Reading configuration with Aero

20-Jun-2016

Aero is a nice configuration library for clojure. Its README does a good job describing its motivations and design goals. Here's how I'd describe it

Aero provides a library for reading config as EDN with added logic for a small set of tag literals that make sense for configuration.

Reading some aero config is a simple as (read-config source) where the source can be anything that clojure.java.io/reader supports (InputStream, File, URI, String etc). Here's an example

;; config.edn
{:port #or [#env PORT 8080]}

(read-config "config.edn")
;; => {:port 8080}

It's pretty obvious that this bit of EDN, when read, should result in a map where the :port value will take on the value of the PORT environment variable if it exists otherwise it'll be 8080. From this snippet we can see two of the tag literals that aero supports #or and #env.

Profiles

When we configure our applications and tools more often than not we need the configuration to control the behavior for a multiple set of circumstances. The classic example is dev, staging and production environments. Aeros solution is the #profile tag. Here's an example

;; config.edn
{:port #profile {:prod 9000 :stage 8000 :default 8080}}

(read-config "config.edn")                   ;; => {:port 8080}
(read-config "config.edn" {:profile :qa})    ;; => {:port 8080}
(read-config "config.edn" {:profile :prod})  ;; => {:port 9000}
(read-config "config.edn" {:profile :stage}) ;; => {:port 8000}

Note: this isn't just useful for server config we can use it for our tools as well. Have you ever configured the clojurescript compiler with multiple builds that are essentially the same? why not use Aero?

Including more config

One of the more interesting tag literals is #include which essentially takes the tagged value and passes it back to read-config as the source for further reading (as EDN). Nice! This means we could split up config into multiple files. One case where this is helpful is secret storage. We shouldn't keep our secrets (API keys etc.) in source control alongside other config. Instead we can include them from another location.

{:secrets #include ".secrets.edn"}

But one question arises pretty quickly. Include ".secrets.edn" relative to what? The project directory? The file it was included from? The classpath? (for jars). Remember read-config requires the source to be compatible with clojure.java.io/reader. What if we wanted to include files through some other mechanism? Or what if we wanted to read in some other format like json?
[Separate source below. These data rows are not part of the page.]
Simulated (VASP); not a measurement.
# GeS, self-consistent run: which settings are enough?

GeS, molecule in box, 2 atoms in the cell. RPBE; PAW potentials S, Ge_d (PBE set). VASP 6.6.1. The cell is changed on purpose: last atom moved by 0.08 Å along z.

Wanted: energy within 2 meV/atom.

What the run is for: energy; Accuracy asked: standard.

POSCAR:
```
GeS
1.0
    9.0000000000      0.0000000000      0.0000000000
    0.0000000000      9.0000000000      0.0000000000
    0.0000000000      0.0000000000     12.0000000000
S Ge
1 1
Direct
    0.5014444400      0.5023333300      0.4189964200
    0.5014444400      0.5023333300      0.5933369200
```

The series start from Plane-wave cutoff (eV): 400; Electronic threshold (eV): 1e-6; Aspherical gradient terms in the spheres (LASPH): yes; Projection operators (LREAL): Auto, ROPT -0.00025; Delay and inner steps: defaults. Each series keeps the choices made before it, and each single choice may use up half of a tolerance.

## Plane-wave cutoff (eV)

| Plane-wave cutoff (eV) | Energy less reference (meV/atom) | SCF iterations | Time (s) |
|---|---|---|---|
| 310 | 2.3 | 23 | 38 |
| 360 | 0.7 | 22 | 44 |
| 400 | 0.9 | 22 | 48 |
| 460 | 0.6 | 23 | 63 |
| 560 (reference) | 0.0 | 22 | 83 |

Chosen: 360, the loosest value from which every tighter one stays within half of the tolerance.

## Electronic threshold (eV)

Aero use the concept of a resolver which is just a function responsible for transforming the #include value into a valid source for read-config. The default resolver will attempt to resolve paths as files relative to the source it was included from. You can specify your own include resolver in the options passed to read-config.

Conclusion

I like Aero because it makes configuration obvious. It's just EDN with some extra leverage for common configuration tasks (env variables, profiles, etc.). For more on Aero check out the README which covers all the tag literals, extensibility, references and some recommended usage patterns.